Again, I’d suggest we’re going round in circles and not moving forward. He points out the lamentable state of education. The products of that education don’t think so – only we, of an earlier education system think so. [The older folk are the guardians of the society in many societies.]

Is he suggesting, in asking that the division between voters and non-voters be dropped, that the Posh and Becks youngster today should be deciding policy for the nation? That people not remotely interested in the affairs of the nation should have a say in it?

Yes, is the firm answer – democracy means the vote for everyone; that’s what we’re defending.   Really, I answer – but we’re not going to get that if twenty million Posh and Becks types are deciding on it.  Would he give the vote to his six year old?  Why not?

We are here now and we need to be there. That involves incremental steps and a steering committee at least getting this set up.

I’m not saying the Posh and Becks types won’t have the vote – I’m suggesting that they need to qualify for the vote, just as in all walks of life.  Would you give the vote to your pre-adolescent child? Well, the Posh and Becks type is a product of the infantilization of our society that so many of us are rabbiting on about, pointing to the nanny state and the woeful condition of education.

Do you see how we’re going around in circles and getting nowhere? We’re calling for “addressing” things but when a proposal addresses it, we don’t like it because it looks elitist.

No, it’s not elitist – it just says we need to be basically qualified to speak authoritatively.

Cherie says that she wouldn’t pass the test. How does she know? Lord T asks which questions would be asked and I say how can I know when they are to be decided in a democratic manner? I can suggest some questions, that’s all.

Questions

Rule N1 – no one is going to agree. As soon as any questions are in place, someone’s going to come along and say he/she disagrees. Taken to its logical conclusion, there’ll never be any questions.

This is the fate of Health Plans in the U.S. By the time they get through all the objections and filtering, the watering down, there is nothing left worth having and it still costs the earth.

So, though the formulators of questions need to heed opinion held by a fair few people, they must not lose sight of the goal. Just as the French have things which define them as French, they have a history and are proud of it, so we also have, despite Brown’s lot trying to change the demographics of the country to make it more susceptible to EU takeover, – we still have quite a good idea of our past.

We can start with our system of government and its path through the centuries, in simple form. I used to teach this to Year 6s and it covered the whole gamut from the Britons to Magna Carta. Now, if a Year 6 could understand and pass a test on it, a voter can or I’d suggest, if he/she can’t, then he shouldn’t be voting until he can.

History haters now come in and ask what the connection is between history and understanding today’s politics. A lot actually, just as Latin is a useful language to know for overall literacy in English.

However, let’s not dwell on that because we’re only going to fragment again. The point is not the relevance of history but that it is but one component of an overall test of competence – to eliminate the Posh and Becks factor.
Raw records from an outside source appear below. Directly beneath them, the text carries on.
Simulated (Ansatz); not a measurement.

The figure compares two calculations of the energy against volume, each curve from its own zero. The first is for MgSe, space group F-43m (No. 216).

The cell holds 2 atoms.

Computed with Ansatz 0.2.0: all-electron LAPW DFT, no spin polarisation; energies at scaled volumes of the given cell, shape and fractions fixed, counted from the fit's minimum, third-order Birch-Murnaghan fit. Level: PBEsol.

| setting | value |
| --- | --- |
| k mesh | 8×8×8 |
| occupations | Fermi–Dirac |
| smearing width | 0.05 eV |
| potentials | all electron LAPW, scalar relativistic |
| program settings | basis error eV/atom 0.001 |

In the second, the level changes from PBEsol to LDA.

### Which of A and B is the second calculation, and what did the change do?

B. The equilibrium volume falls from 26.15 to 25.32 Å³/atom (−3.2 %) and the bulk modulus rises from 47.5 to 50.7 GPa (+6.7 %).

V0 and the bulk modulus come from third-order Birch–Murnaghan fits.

Detractors of the test point to people “being excluded”? Who’s being excluded, for goodness sake? Aren’t you capable of reading the notes and swotting for this test? If not, what job do you currently hold down? Yes, you might say but the poor ASBO with his chav friends is excluded.

Yes. Yes he is. For the moment and there’s the rub.

Like a child, he is not capable at this point. He can become capable if he wishes to. If he really wants to have his vote, if he wants to get all democratic and say he wants his right to have a vote, fine – get on down to the council office where he signed up for his housing benefit, get the notes, get someone he knows in the area ejukated-like and swot up for the test.

I really can’t see the practical problems.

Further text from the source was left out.